Amend the bill as a whole by adding new sections designated sections 14.3 and 14.7, following sec. 14, to read as follows:

"Sec. 14.3. NRS 278.170 is hereby amended to read as follows:

278.170 1. The commission may prepare and adopt all or any part of the master plan or any subject thereof, except as otherwise provided in subsection 2, for all or any part of the city, county or region. Master regional plans must be coordinated with similar plans of adjoining regions, and master county and city plans within each region must be coordinated so as to fit properly into the master plan for the region.

2. In counties whose population is 100,000 or more, if the commission prepares and adopts less than all subjects of the master plan, as outlined in NRS 278.160, it shall include, in its preparation and adoption, the conservation, housing , land use and population plans described in that section.

Sec. 14.7. NRS 278.210 is hereby amended to read as follows:

278.210 1. Before adopting the master plan or any part of it, or any substantial amendment thereof, the commission shall hold at least one public hearing thereon, notice of the time and place of which shall be given at least by one publication in a newspaper of general circulation in the city or county, or in the case of a regional planning commission, by one publication in a newspaper in each county within the regional district, at least 10 days before the day of the hearing.

2. The adoption of the master plan, or of any amendment, extension or addition thereof, [shall] must be by resolution of the commission carried by the affirmative votes of not less than two-thirds of the total membership of the commission. The resolution [shall] must refer expressly to the maps, descriptive matter and other matter intended by the commission to constitute the plan or any amendment, addition or extension thereof, and the action taken [shall] must be recorded on the map and plan and descriptive matter by the identifying signatures of the secretary and chairman of the commission.

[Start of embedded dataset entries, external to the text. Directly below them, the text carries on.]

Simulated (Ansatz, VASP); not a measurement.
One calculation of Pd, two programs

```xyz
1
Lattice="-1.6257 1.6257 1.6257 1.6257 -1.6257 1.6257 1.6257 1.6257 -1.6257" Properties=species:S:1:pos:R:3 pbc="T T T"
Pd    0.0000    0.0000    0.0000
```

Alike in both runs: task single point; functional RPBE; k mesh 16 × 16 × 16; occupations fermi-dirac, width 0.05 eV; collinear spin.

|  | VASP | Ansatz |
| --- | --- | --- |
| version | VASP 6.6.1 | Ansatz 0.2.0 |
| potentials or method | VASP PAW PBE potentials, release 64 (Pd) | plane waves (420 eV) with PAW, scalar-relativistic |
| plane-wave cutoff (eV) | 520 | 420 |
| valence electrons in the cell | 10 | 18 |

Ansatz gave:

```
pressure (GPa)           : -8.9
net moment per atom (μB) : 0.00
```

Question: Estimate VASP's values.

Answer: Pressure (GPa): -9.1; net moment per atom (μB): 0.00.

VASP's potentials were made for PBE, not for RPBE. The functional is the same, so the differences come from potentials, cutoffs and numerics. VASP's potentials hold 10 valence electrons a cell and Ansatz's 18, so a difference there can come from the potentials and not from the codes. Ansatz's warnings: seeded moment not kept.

3. No plan or map, hereafter, [shall] must have indicated thereon that it is a part of the master plan until it [shall have] has been adopted as part of the master plan by the commission as herein provided for the adoption thereof, whenever changed conditions or further studies by the commission require such amendments, extension, or addition.

4. Except as otherwise provided in this subsection, the commission shall not amend the land use plan of the master plan set forth in paragraph (f) of subsection 1 of NRS 278.160 more than four times in a calendar year. The provisions of this subsection do not apply to a change in the land use designated for a particular area if the change does not affect more than 25 percent of the area.

5. An attested copy of any part, amendment, extension of or addition to the master plan adopted by the planning commission of any city, county or region [shall] must be certified to the governing body of [such] the city, county or region.

[5.] 6. An attested copy of any part, amendment, extension of or addition to the master plan adopted by any regional planning commission [shall] must be certified to the county planning commission and to the board of county commissioners of each county within the regional district.".

Amend sec. 15, page 7, line 8, by deleting:

"be adopted in accordance with" and inserting:

"[be adopted in accordance with] strictly conform to".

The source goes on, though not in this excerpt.